Introduction to the YAML format

According to the specification, YAML (a recursive acronym for YAML Ain't Markup Language) is a human-friendly, cross language, Unicode-based data serialization language designed around the common native data type of programming languages. arara uses this format in three circumstances:

  1. Parametrized directives, as the set of attribute/value pairs (namely, argument name and corresponding value) is represented by a map. This particular type of directive is formally introduced in Important concepts.

  2. Rules, as their entire structure is represented by a set of specific keys and their corresponding values (a proper YAML document). A rule follows a very strict model, detailed in Important concepts.

  3. Configuration files, as the general settings are represented by a set of specific keys and their corresponding values (a proper YAML document). Configuration files are covered in Configuration.

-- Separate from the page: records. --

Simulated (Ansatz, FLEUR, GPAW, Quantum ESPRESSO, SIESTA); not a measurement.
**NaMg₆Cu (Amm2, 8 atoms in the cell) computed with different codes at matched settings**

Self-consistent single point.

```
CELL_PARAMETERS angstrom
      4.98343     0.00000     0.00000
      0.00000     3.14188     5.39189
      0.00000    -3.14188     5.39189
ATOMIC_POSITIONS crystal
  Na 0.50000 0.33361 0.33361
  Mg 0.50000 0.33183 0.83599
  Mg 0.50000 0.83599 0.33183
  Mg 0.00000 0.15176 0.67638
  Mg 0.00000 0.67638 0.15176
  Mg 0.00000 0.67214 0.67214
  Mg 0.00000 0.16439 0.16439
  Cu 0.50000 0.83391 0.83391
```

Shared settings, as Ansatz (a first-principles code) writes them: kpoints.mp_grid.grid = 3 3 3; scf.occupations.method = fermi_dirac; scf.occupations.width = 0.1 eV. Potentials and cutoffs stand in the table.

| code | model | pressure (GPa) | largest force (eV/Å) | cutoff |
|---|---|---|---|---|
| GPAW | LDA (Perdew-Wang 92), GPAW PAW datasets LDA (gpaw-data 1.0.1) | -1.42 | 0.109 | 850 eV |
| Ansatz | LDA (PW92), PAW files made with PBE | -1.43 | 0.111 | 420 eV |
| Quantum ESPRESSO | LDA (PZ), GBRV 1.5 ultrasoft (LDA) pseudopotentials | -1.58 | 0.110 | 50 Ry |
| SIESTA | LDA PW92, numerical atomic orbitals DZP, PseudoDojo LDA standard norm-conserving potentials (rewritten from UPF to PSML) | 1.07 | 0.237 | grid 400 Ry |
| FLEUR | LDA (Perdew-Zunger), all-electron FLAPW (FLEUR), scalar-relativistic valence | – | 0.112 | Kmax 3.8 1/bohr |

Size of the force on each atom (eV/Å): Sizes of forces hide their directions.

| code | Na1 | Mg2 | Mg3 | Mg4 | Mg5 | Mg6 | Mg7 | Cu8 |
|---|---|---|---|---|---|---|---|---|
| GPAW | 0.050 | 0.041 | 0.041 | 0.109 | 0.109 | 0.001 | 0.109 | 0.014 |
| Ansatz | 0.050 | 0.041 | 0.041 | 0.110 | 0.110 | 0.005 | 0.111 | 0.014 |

This chapter only covers the relevant parts of the YAML format for a consistent use with arara. For advanced topics, I highly recommend the complete format specification, available online.

Collections

According to the specification, YAML's block collections use indentation for scope and begin each entry on its own line. Block sequences indicate each entry with a dash and space. Mappings use a colon and space to mark each key: value pair. Comments begin with an octothorpe #. arara relies solely on mappings and a few scalars to sequences at some point. Let us see an example of a sequence of scalars:

team:
- Paulo Cereda
- Marco Daniel
- Brent Longborough
- Nicola Talbot
- Ben Frank

It is quite straightforward: team holds a sequence of four scalars. YAML also has flow styles, using explicit indicators rather than indentation to denote scope. The flow sequence is written as a comma-separated list within square brackets:

primes: [ 2, 3, 5, 7, 11 ]

Attribute maps are easily represented by nesting entries, respecting indentation. For instance, consider a map developer containing two keys, name and country. The YAML representation is presented as follows:

developer:
name: Paulo
country: Brazil

Similarly, the flow mapping uses curly braces. Observe that this is the form adopted by a parametrized directive (see syntax in Important concepts):

developer: { name: Paulo, country: Brazil }

An attribute map can contain sequences as well. Consider the following code where developers holds a list of two developers containing their names and countries:

developers:
- name: Paulo
  country: Brazil
- name: Marco
  country: Germany

The previous code can be easily represented in flow style by using square and curly brackets to represent sequences and attribute maps.

Scalars

Scalar content can be written in block notation, using a literal style, indicated by a vertical bar, where all line breaks are significant. Alternatively, they can be written with the folded style, denoted by a greater-than sign, where each line break is folded to a space unless it ends an empty or a more-indented line. It is mportant to note that arara intensively uses both styles (as seen in Section~\ref{sec:rule}, on page~\pageref{sec:rule}). Let us see an example:

logo: |
  This is the arara logo
  in its ASCII glory!
    __ _ _ __ __ _ _ __ __ _
   / _` | '__/ _` | '__/ _` |
  | (_| | | | (_| | | | (_| |
   \__,_|_|  \__,_|_|  \__,_|
slogan: >
  The cool TeX
  automation tool

As seen in the previous code, logo holds the ASCII logo of our tool, respecting line breaks. Similarly, observe that the slogan key holds the text with line breaks replaced by spaces (in the same fashion TeX does with consecutive, non-empty lines).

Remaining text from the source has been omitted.